Intel has made its neuromorphic chip available to the broader research community.

The chip itself is known as Loihi, but Intel combines eight to 32 of the chips to form one 'Nahuku board' and then combines several Nahuku boards to form one Pohoiki Beach neuromorphic system containing 64 Loihi chips.

Officially launched today at the Defense Advanced Research Projects Agency’s Electronics Resurgence Initiative 2019 summit in Detroit, Michigan, the eight million neuron Pohoiki Beach is somewhat inspired by the architecture of the human brain.

Brain-on-a-chip

Nahuku close up
Nahuku close up – Intel

“We’ve implemented a programmable feature set which is faithful to neuromorphic architectural principles. It is all distributed through the mesh in a very fine-grained parallel way which means that we believe it is going to be very efficient for scaling and performance compared to a von Neumann type of an architecture approach," Mike Davies, director of Intel’s Neuromorphic Computing Lab, told DCD last year for our deep dive feature exploring various ambitious neuromorphic computing approaches underway around the world.

“We are impressed with the early results demonstrated as we scale Loihi to create more powerful neuromorphic systems. Pohoiki Beach will now be available to more than 60 ecosystem partners, who will use this specialized system to solve complex, compute-intensive problems," Rich Uhlig, managing director of Intel Labs, said.

The system relies on spiking neural networks, which use the frequency of spikes, or the timing between spikes, to encode information, akin to how neurons in the brain communicate through "pure unit impulses where all the information is conveyed simply in the timing of the spikes and the relative timing of different spikes from different neurons,” University of Manchester's Professor Steve Furber told us last year.

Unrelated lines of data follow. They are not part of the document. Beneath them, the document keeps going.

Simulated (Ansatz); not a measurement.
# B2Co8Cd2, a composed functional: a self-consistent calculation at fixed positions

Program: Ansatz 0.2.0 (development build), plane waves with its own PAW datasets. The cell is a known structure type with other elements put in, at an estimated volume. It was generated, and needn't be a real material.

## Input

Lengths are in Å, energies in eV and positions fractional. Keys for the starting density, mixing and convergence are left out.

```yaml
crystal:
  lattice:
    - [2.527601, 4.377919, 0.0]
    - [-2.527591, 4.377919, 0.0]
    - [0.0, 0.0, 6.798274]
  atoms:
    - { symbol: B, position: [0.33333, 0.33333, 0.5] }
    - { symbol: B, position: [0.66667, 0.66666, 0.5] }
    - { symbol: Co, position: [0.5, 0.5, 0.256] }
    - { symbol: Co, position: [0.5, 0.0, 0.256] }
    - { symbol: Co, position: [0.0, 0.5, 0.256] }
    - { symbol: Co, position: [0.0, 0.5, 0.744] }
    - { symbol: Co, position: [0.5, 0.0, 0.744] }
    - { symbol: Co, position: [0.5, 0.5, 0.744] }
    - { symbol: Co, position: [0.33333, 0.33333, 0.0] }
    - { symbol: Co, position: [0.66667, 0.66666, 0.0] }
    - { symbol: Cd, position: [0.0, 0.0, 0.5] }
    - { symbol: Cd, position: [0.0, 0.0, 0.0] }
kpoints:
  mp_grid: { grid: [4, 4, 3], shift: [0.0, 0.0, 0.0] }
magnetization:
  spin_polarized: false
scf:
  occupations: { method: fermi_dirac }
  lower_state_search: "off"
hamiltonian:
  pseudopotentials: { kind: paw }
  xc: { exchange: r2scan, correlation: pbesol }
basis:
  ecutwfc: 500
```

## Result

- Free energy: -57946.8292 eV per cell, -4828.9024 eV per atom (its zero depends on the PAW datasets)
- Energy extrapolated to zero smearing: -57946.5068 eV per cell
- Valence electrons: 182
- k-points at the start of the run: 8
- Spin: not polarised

This approach can lead to faster computation on certain workloads, and vastly less power usage than with conventional systems - making it more attractive for Edge devices.

"With the Loihi chip we've been able to demonstrate 109 times lower power consumption running a realtime deep learning benchmark compared to a GPU, and five times lower power consumption compared to specialized IoT inference hardware,” Chris Eliasmith, co-CEO of Applied Brain Research and professor at University of Waterloo, said.

“Even better, as we scale the network up by 50 times, Loihi maintains real-time performance results and uses only 30 percent more power, whereas the IoT hardware uses 500 percent more power and is no longer real-time.”

Later this year, Intel promises to introduce a larger Loihi system named Pohoiki Springs, which will build on the Pohoiki Beach architecture. A version of Pohoiki Springs was detailed to DCD in 2018 that comprised of up to 768 chips.

If you are interested in reading about other non-von Neumann architectures, be sure to subscribe to the latest magazine. In our summer edition of the free magazine, we explore in-memory computing using phase-change memory chips for a new take on deep learning workloads.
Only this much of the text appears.